Black freedom struggle and the CP's contributions [sic]

Andrew Kliman Andrew_Kliman at email.msn.com
Tue Aug 11 19:58:30 PDT 1998


To Mat: As I hope you can tell from Charles Brown's post, no, my remarks about some quarters of this list was not intended to single you out in particular. I was responding to the whole discussion. In particular, it seemed, and seems, to me that Denby's concreteness stands in sharp contrast to those who fleetingly genuflect in the abstract to the Stalinists having made "mistakes," but then rush to glolify them, or at least to denounce the private property-form of capitalism only, without even a word of actual condemnation of capitalism in its state-property form and its representatives at home.

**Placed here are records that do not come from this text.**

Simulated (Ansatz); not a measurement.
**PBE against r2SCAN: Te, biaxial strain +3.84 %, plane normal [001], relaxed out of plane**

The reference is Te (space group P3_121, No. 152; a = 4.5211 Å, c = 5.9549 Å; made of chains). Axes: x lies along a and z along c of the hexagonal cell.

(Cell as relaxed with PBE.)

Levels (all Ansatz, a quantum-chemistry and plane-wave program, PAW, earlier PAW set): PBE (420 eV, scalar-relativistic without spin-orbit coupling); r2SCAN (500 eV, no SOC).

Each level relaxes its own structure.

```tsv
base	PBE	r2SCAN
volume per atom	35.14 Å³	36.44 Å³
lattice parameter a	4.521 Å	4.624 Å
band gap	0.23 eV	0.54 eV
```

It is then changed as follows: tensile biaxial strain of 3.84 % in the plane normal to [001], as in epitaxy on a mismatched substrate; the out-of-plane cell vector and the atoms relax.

Let me also use this as an opportunity to comment on the related notion that the collapse of the USSR has been bad for the left. First, this makes a fetish out of the left, as if the point were its its preservation and expansion rather than social transformation. Second, it is no mystery why the left has suffered from this:

too much of the left is implicated in the failure of Stalinism, not excluding the "independent" leftists who genuflect to "mistakes";

by virtue of the symbiotic attempts of the Stalinists and the U.S. government to identify Marxism and socialism with state-capitalist totalitarianism, the concepts of socialism and Marx's own Marxism have been wrongly discredited as well in the public mind;

because of this, and because of the very successful attempts of the Stalinists to use calls for "unity" (behind their leadership, of course) to suppress a real debate on the left, and the acquiesce of supposed independent leftists to this "unity," genuine Marxian socialism is almost unknown, and therefore cannot represent an opposite pole of attraction to capitalism at the moment;

too much of the left, not only the Stalinists, has impoverished the concept of socialism, reducing it to nationalized property and the Plan, so that, with the failure of this concept, it has no real alternative to existing society to offer.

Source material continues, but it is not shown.